15 minutes: Spaghetti Sunset

9:37

I eat pretty late at night. These days, it’s around 9 p.m. I know it’s not good and I can’t help it but on Thursdays, it’s farmers market night and I’m busy trying to figure out what to do with last week’s produce while working in this week’s produce. What to cook, what to save, what will go in breakfast tomorrow, what I need to freeze.

But nights like these, I’m glad I waited until late. Just as I was rinsing the last of my strawberries, I looked behind me over at my cooling dinner. But the sunset in my picture window above the counter where my dinner sat caught my eye. There was a magnificent orange horizon with tinges of blues and purples in the clouds above it.

“That’s it,” I thought. “It’s time for dinner … on the porch.”

So no phone, no anything, just my bowl of farmers market veggies and tomato sauce spooned over a heaping pile of spaghetti squash, a glass of white wine and my latest favorite fleece (It IS summer in the Pacific Northwest. It wouldn’t be a summer evening without a fleece.)
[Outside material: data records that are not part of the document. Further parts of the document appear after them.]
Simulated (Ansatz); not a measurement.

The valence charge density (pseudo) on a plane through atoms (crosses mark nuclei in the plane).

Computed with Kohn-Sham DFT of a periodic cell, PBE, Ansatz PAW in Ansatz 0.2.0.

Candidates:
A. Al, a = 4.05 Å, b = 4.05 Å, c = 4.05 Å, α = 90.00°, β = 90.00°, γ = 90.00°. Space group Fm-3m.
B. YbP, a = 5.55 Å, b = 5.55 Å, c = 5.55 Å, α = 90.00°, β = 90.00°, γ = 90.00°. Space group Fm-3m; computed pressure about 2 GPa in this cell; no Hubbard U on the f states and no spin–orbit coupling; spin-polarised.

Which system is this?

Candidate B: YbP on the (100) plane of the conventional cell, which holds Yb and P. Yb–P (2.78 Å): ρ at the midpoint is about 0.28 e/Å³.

And so I dragged my chair to the western most corner of my front porch so I could see the partial mountaintop view that comes out when the clouds are high or, for once, have disappeared.

The hues turned fast as they always do, but still slow enough to enjoy. At one point, the layer of clouds perfectly hovered above the mountains, leaving just enough sky to be filled in with purple and pinks. If I stretched my neck enough, I could see a layer of clouds in the foothills, just below the mountain peaks.

But the sunset has calmed down now, with the clouds simply turning a blueish grey. A thin line of pink sits just above the jagged peaks of the Olympics. Yet the pink makes a bigger impact with its reflection hitting the high level of clouds that are starting to overtake the skies above Bremerton.

My street is a main thoroughfare but not too busy. It’s four lanes wide but the city recently reduced it to two lanes with parallel parking replacing the outside lanes. People are slowly adjusting to parking on the busy street. We’re so used to the comforts of our side streets and parking permits.

It’s a decent summer evening in the PNW. Actually, it’s pretty typical for June. It’s been raining for a week straight, the type of rain we get typically in the winter, except it’s 35 degrees warmer, thankfully. It gives the allergies a break as well as our water bills. Affectionally referred to as “Juneuary.”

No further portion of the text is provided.